July 13, 2004 – V.I. National Park Superintendent Art Frederick Monday night launched phase one of a project to give the park system a new comprehensive management plan within two and a half years.
Frederick, who became the park chief eight months ago, explained the current plan dates back to 1983 and its "useful life probably ended in 1995." He added, "This new CMP will provide a blueprint for stewardship of the park that will create a clear vision and direction for the next 15 to 20 years."
Monday's meeting, at the National Guard Armory on St. Thomas, was the first of several opportunities the public will have to give input to shape the future of the territory's national park system. Meetings also are scheduled for Cruz Bay and Coral Bay on St. John. The park system includes the main park covering much of St. John, more than 100 acres on Hassel Island in the Charlotte Amalie harbor, and Coral Reef National Monument off St. John.

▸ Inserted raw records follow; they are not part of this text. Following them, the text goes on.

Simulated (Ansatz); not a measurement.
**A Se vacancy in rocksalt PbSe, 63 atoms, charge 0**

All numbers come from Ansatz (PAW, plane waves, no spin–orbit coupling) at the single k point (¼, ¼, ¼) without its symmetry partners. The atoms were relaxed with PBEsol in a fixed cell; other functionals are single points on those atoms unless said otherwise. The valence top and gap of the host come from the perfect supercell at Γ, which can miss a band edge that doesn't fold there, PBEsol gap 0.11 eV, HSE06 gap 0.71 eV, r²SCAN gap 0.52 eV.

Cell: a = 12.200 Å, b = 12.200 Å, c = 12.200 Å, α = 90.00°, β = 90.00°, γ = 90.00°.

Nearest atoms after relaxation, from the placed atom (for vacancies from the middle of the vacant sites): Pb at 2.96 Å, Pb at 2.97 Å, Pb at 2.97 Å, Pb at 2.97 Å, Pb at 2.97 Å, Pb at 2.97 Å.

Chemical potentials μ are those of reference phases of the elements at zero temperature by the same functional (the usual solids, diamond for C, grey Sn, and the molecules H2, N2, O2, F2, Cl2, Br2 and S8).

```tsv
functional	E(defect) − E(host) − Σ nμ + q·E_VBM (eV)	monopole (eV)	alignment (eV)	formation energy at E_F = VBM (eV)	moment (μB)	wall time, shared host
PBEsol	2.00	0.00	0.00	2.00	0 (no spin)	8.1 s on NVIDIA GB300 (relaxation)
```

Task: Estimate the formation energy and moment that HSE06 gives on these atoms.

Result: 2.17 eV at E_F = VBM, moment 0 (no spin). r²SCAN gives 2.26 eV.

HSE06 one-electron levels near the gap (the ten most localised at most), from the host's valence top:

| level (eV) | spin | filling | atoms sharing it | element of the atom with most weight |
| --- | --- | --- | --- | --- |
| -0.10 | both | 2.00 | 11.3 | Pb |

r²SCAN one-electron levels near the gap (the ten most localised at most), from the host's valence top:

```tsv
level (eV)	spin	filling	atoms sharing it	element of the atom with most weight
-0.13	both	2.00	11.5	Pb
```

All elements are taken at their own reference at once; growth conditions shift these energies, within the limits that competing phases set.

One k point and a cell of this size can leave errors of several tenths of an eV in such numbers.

Frederick outlined the strategy for producing the CMP. It will include several opportunities for public comment, exploration of various options based on input from park staff and the community, and a series of impact studies. He said a first draft of the document could be ready for public review by winter of next year, at which time residents will be invited to a second round of discussions.
"It's your park, not my park," Frederick said, stressing that while he feels "lucky to be the chief steward of these precious resources," the people of the Virgin Islands ultimately must look after the park.
Those from the community who provided input focused their comments on the future of Hassel Island. According to earlier Source reports, 133 of Hassel Island's 135 acres belong to the park. The signal tower, battery and garrison house belong to the local government. Additionally, a few parcels with houses along the shore are privately owned.
Dana Montenegro was born and raised on Hassel Island and, while not against the development of a viable park there, he wants to see it done "properly and smartly," and with a great deal of input from the island's residents. "It should be a resource for all of us, but it shouldn't be a theme park," he said.
St. Thomas resident Rik Van Rensselaer said he's been nursing a dream for the island for more than 20 years. He wants to see the old Creque Marine Railway, located on Hassel's western shore across from Frenchtown, refurbished and turned into a maritime museum. He also said he wants to see the remains of the Royal Mail Inn restored and possibly turned into a park services headquarters.
"Hassel Island has the potential to be a thriving urban park, much like Central Park in New York City," Van Rensselaer said.
Edward "Harmon" Killebrew said he holds a lease for 14,828 square feet at the top of Signal Hill on Hassel Island. Killebrew has long been anxious to see the island turned into a place where V.I. students can learn history and culture first hand so they can later serve as interpreters of the site for visitors. Killibrew, although often vocal about Hassel Island, kept his comments to a minimum on Monday, reminding the crowd that "everything everyone wants to do on Hassel Island is going to cost money."
Whatever the future of Hassel Island, Frederick made it clear nothing will be decided anytime soon. "This is the third CMP I've worked on, and I don't think it's going to happen" within the projected time frame, he said. Frederick was part of the CMP teams for the Blue Ridge Parkway and Cumberland Island National Seashore.
The St. John phase one meetings will be held on Tuesday from 6 to 8 p.m. at Julius Sprauve School in Cruz Bay, and on Wednesday from 6 to 8 p.m. at the John's Folley Learning Institute in Coral Bay.
Frederick said public input will be taken until Aug. 16. Interested residents can get the details on how to submit comments and ideas by visiting the V.I. National Park Web site.